Theme Time Radio Hour (Seasons 1-3) – Various Artists (Ace)

These three double-disc sets are based on Bob Dylan’s Theme Time Radio Hour. No, you can’t hear Dylan intro the songs on these compilations, but there is still plenty to get excited about.

Apparently Dylan chooses a “theme” for each of his programmes, such as “Truth & Lies”, “Goodbye”, “Night”, or “Madness” and then scours the last 100 years of recorded music for songs that fit the theme. The result is an amazing collection of eclectic music reaching back to the 1920s and going up until very recently. The styles of music range from r&b to zydeco to ska to country to jazz to blues to folk, rock and everything in-between.  The artists range from the likes of Fred Astaire to Nirvana.

Each of the three volumes contains 50 tracks, most are fairly obscure although there are a few hits scattered about…Elvis Presley’s Little Sister, Dionne Warwick’s Do You Know The Way To San Jose, The White Stripes’  Seven Nation Army are tucked in amongst such chestnuts as Leroy Carr’s 1930 recording of Papa’s On The Housetop, Red Ingle & The Natural Seven’s Cigareets, Whuskey And Wild, Wild Women (1948) and Cripple Clarence Lofton’s Strut That Thing (1935).

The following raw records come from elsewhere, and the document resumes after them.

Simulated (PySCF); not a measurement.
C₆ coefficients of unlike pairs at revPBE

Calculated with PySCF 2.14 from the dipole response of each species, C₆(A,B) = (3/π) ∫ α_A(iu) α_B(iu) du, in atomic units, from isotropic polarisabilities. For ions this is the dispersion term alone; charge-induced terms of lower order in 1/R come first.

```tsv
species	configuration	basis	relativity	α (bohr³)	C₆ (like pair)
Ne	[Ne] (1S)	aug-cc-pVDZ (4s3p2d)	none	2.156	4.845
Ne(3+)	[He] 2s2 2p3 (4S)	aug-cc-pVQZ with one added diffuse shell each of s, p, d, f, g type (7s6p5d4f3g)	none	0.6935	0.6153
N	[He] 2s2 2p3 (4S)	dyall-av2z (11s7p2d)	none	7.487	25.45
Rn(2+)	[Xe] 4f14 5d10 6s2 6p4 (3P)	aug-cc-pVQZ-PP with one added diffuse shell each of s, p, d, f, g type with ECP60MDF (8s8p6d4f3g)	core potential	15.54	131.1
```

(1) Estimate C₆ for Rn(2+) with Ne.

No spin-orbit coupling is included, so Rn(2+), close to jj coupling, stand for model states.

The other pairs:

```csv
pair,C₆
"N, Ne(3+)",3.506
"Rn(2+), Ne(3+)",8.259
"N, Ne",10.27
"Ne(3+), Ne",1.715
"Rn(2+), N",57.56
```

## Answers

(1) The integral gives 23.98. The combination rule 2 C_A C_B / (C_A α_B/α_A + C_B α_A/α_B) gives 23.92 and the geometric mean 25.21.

The tracks seem to be randomly arranged. Season 3 starts with a Bobby “Blue” Bland soul scorcher from 1962 into the Western Swing of Cliff Bruner’s 1938 track Bring It On Home To Grandma and then to folkie Jessie Winchester’s Payday, produced in 1970 by The Band’s Robbie Robertson.

The tracks range from the musically sublime…O.V. Wright’s A Nickel And A Nail….to the ridiculous…Jimmie Lunceford’s I’m Nuts About Screwy Music.

The good folks at Ace Records have included a generous booklet with each edition featuring plenty of cool photos and a write-up about each of the tracks. The result is three of the coolest mixtapes you could ever hope for and a mini history of popular (and not so popular) music of the past 100 years.